Perhaps we are too quick to dismiss the in-flight food we are served. I'm always intrigued by the willingness of certain carriers to serve meals given the short duration of a flight. It's not as if as passengers we've left an airport where food isn't available – no train company would ever decide they had to serve everyone on a London to Glasgow train.

The notion of being fed on a flight is one of the last vestiges of the grand days of aviation, when flying long haul took hours and there was really very little to do except eat, drink and smoke. In the days when only the wealthy could afford to fly, food was served across many courses with real crockery and cutlery, and was seen both as a way of breaking the monotony and as a necessity due to the length of the flight. The jet engine made travel cheaper and passenger numbers increased – the crockery and cutlery moved behind the curtain to the rarefied air of business class, and those in economy were fed from trays. It is perhaps no coincidence that the post-war era also saw the creation of the airline meal's landlocked cousin –the TV dinner. Food slipped off the dining table to be served in and on a plastic tray. Progress.

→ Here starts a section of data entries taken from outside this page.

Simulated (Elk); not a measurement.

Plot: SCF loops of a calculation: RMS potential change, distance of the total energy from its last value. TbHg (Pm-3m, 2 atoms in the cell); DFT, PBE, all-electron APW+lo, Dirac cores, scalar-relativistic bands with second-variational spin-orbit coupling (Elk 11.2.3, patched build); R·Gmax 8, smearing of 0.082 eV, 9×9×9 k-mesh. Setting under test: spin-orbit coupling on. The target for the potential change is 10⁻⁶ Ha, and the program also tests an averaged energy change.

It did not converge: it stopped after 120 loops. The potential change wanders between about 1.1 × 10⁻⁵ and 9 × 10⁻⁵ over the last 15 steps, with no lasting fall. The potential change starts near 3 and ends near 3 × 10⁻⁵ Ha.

It wasn't only the rise of the age of plastic - there are significant factors that determine the quality of the food we are served. The first is that running any airline is notoriously expensive, and food (especially that served in economy) is simply another cost that affects the bottom line. The second is the logistics involved in producing each meal. Gate Gourmet prepares food for over 9000 flights daily – that's over 250 million passenger meals a year. LSG SkyChefs is the world's largest, with 300 airline partners, dishing up a staggering 578 million meals per annum. That's a lot of food, all of it prepared off-site, shipped in, chilled and loaded before take off. Any hot food served on a plane has to be robust enough to survive being reheated onboard within the incredibly tight surroundings of an airplane galley, hence the industry mantra that 'wetter is better' – covering meat dishes in sauce has long been considered the ideal way to keep food at its best through the heating process. A rather rudimentary yet effective solution.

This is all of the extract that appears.